Wednesday, April 6, 2011

Fexpr

Fexpr is a noun.  It's pronounced FEKSper.  A fexpr is a procedure that acts on the syntax of its operands, rather than on the values determined by that syntax.

This is only in the world of Lisp programming languages — not that only Lisps happen to have fexprs, but that having fexprs (and having the related characteristics that make them a really interesting feature) seemingly causes a programming language to be, at some deep level, a dialect of Lisp.  That's a clue to something:  although this acting-on-syntax business sounds superficial, it's a gateway to the deepest nature of the Lisp programming-language model.  Fexprs are at the heart of the rhyming scheme of Lisp.

Data as programs

When Lisp reads a syntax (i.e., source code) expression, it immediately represents the expression as a data structure; or at least, in theory it does.  For fexprs to even make sense, this would have to be true:  a procedure in a program acts on data, so if you're passing the operand syntax expressions to a procedure, those expressions have to be data.  The Lisp evaluator then interprets the syntax expression in data form, and that's the whole of Lisp:  read an expression and evaluate it, read another and evaluate it, and so on.
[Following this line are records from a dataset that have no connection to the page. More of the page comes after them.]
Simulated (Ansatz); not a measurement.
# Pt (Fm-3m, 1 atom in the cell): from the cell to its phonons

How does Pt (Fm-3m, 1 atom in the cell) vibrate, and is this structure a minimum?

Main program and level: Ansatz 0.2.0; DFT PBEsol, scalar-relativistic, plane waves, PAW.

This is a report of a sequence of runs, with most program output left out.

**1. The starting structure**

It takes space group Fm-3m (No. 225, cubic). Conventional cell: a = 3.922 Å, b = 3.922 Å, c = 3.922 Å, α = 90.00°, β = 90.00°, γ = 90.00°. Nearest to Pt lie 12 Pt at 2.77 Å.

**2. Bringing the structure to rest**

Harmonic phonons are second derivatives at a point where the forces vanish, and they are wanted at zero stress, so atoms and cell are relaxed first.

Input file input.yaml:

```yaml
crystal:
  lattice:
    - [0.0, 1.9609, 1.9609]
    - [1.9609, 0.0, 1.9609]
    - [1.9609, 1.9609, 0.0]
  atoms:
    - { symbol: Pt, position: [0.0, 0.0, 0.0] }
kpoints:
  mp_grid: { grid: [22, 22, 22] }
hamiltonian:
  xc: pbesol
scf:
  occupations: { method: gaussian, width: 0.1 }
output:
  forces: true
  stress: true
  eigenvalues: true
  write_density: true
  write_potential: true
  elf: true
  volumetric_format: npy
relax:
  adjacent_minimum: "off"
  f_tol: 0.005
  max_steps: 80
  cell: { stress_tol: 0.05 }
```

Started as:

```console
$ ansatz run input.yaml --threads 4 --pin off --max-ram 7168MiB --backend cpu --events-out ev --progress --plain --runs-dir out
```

But Lisp was designed, from the start, specifically for manipulating an especially simple and general kind of data structures, essentially trees (though they can also be viewed as nested lists, hence the name of the language, short for LISt Processing).  And syntax expressions are represented as these same trees that are already Lisp's native data structure.  And, the Lisp evaluator algorithm isn't limited to data that started life as a representation of syntax:  any data value can, in principle, be evaluated.  Which means that a fexpr doesn't have to act on syntax.

The theory of fexprs

One reason it matters that fexprs can act on non-syntax, is because of a notorious theoretical result about fexprs.  Proving programs correct usually makes heavy use of determining whether any two source expressions are interchangeable.  When two source expressions may be operands to a fexpr, though, they won't be interchangeable in general unless they're syntactically identical.  So with fexprs in the language, no two distinct operands are ever universally interchangeable.  This was famously observed by Mitch Wand in a journal article back in 1998, The Theory of Fexprs is Trivial.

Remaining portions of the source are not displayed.